Trading penny stocks for any investor, no matter how skilled, can be a boom or bust experience and should be undertaken with caution. Penny stocks are stocks that trade at a relatively low price and market capitalization, and choosing the right penny stock to invest in can be a challenging and head-scratching experience for the beginner. Sometimes, it seems you’re better off just throwing a dart at a stock listing and hoping for the best. Although there is no way to predict how any one stock will perform, there are certain indicators to look for that will narrow the playing field and make trading penny stocks easier and less risky.
Start by opening an online investment account with a reputable broker. There are many that specialize in the over-the-counter market, where all penny stocks are traded. Some brokers have minimums to open an account, but their per-trade commission is relatively low.
Watch out for the "pump and dump" scheme. It's a form of stock manipulation by shady stock traders or PR firms that artificially "pump" or inflate the price of a stock through false or misleading statements to sell their cheaply purchased stock at a higher price. Once the operators of the scheme "dump" their overvalued shares, the price falls and investors lose their money. This scheme is usually practiced through email spam campaigns and newsletters.

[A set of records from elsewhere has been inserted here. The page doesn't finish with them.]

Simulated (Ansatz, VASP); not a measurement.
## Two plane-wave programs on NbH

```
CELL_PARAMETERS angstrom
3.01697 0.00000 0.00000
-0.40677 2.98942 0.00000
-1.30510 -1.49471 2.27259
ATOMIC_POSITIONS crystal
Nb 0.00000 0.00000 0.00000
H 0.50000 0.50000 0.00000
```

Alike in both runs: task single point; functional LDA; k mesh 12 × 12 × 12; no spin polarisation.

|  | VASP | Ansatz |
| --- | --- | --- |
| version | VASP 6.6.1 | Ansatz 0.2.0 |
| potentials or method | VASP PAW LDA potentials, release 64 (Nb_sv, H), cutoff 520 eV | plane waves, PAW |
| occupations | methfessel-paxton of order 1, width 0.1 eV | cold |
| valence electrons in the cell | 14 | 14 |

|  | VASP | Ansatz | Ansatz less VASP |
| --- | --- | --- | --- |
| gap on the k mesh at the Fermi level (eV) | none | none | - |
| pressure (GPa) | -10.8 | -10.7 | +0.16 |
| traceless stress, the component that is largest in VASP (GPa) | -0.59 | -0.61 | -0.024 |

A beginner should be aware that penny stocks are generally traded over the counter (OTC) rather than on markets such as the New York Stock Exchange or Nasdaq, where there is more control and transparency. The major difference is that OTC securities are unlisted, so there is no central exchange for the market. It's easier to manipulate a stock when there is little or no independent information available about a company.
When trading penny stocks, the beginner should look at the price-to-earnings ratio for a company's stock, which is the current price per share divided by its earnings per share. For example, if a company is currently trading at $40 a share and its earnings over the last 12 months were $1.50 per share, the P/E ratio would be $26.66 ($40 divided by $1.50). In general, a P/E ratio helps determine whether a stock is overvalued or undervalued. An investor should always compare the P/E ratio of one company to other companies in the same industry to get a better idea of a company's performance.
Next, look at the price-earnings-to-growth ratio to determine the value of a stock while considering its earnings growth. The PEG ratio is a widely used indicator of a stock's potential value. It is favored by many analysts over the P/E ratio because it also accounts for growth. In general, the P/E ratio is higher for a company with a higher growth rate. Thus, using just the P/E ratio would make high-growth companies overvalued relative to others. By dividing the P/E ratio by the earnings growth rate, you get a ratio that is assumed to be better for comparing companies with different growth rates.
Consider the company's debt ratio. This indicates what proportion of debt a company has relative to its assets. Obviously, the more assets and the less debt a company has, the better. This will give the investor an idea of the potential risks a company faces in terms of its debt load.
Examine the cash flow of a company, which is essential to solvency. Cash flow is also crucial to survival. Having adequate cash on hand will ensure that creditors, employees and others can be paid on time. If a business does not have enough cash to support its operations, it's not solvent and is a likely candidate for bankruptcy.
Stay away from penny stocks with low daily-trading volumes. When a stock averages only a few thousand shares a day, there's probably not much interest in it, and you'd be hard-pressed to sell your shares when you wanted, especially if you held a considerable amount. Instead, look for those companies that trade over a million shares a day. You're more likely to buy and sell at a price you desire.
Follow one simple, last rule, which applies to any type of investing: Never gamble on a stock and never invest money you cannot afford to lose. Don't go it alone. Seek the advice of a qualified financial adviser or broker. Remember, many so-called "experts" have lost a lot money believing they knew more than everyone else.